It’s the fourth of a series of articles on topics around hydrogen economy and applications.
Feedbacks, questions and contributions are welcome (at firstname.lastname@example.org)
Does a bus workshop need to be upgraded to repair fuel cell vehicles? The answer is: yes and no. Upgrading the existing workshop facility depends on what work will be carried out there on a fuel cell vehicle.
There are three types of work on fuel cell vehicles which influence the repair facility equipment:
- Conventional activities on the vehicle, such as changing tyres, bodywork, working on 12- and 24-volt systems, cleaning, etc.

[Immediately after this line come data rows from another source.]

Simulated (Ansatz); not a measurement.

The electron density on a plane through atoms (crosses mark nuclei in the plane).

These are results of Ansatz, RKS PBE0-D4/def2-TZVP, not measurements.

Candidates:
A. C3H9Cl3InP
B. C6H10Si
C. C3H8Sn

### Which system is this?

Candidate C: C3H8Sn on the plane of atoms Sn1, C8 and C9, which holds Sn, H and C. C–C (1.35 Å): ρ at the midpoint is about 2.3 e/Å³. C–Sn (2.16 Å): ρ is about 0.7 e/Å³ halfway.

- Work on the fuel cell and hydrogen system (except the hydrogen tank)
- Flushing and draining the hydrogen tank (or any other activity with possible release of large quantities of hydrogen)
Maintenance on fuel cell buses: conventional activities*
Fuel cell vehicles built according to current EU directives are considered to be technically leak-proof. This means that fuel cell vehicles can be initially handled like all other vehicles in the repair facility. Mechanical work, such as wheels change, which does not interfere with the tank or fuel cell system, can be carried out as usual.
Working on the fuel cell system
In this context, the main difference between fuel cell and conventional vehicles is the hydrogen fuel (H2). Considering the specific properties of this gas (e.g.: colourless, odourless), the repair facility should be “upgraded” for safe use of H2-vehicles. When working on the fuel cell and H2 system, small amounts** of H2 can be released. The working area should be equipped with appropriate ventilation (e.g.: air exchange rates > 3) and H2 sensors.
Flushing and draining the hydrogen tank
The hydrogen system must be emptied and flushed with a non-combustible inert gas (e.g., nitrogen) before performing any work which may potentially release large quantities of hydrogen. In this case, the hydrogen will be first discharged safely through a vent line into free atmosphere. This work can be carried out on a designated outdoor work area. Alternatively, an appropriate equipped indoor workshop area can be also used for this purpose. In such a case, an indoor mounted vent line allows a safe release of hydrogen into outdoor area, typically over the workshop roof level into a free atmosphere. Depending on the amount of hydrogen and the pressure level, the blow-off area at vent line opening on the roof is usually defined as ATEX zone.
*In principle, same rules apply by setting up a repair facility for fuel cell vehicles as for conventional fuels: A risk assessment must be carried out in accordance with Council Directive 89/655/EEC of 30 November 1989 concerning the minimum safety and health requirements for the use of work equipment by workers at work. National laws and regional codes may apply additionally to the European directives.
**Definition of “small amounts” may vary according to regulations, codes and standard at national level. In Germany, professional association (Berufsgenossenschaft) defined “small amount” up to 60 standard litres of hydrogen.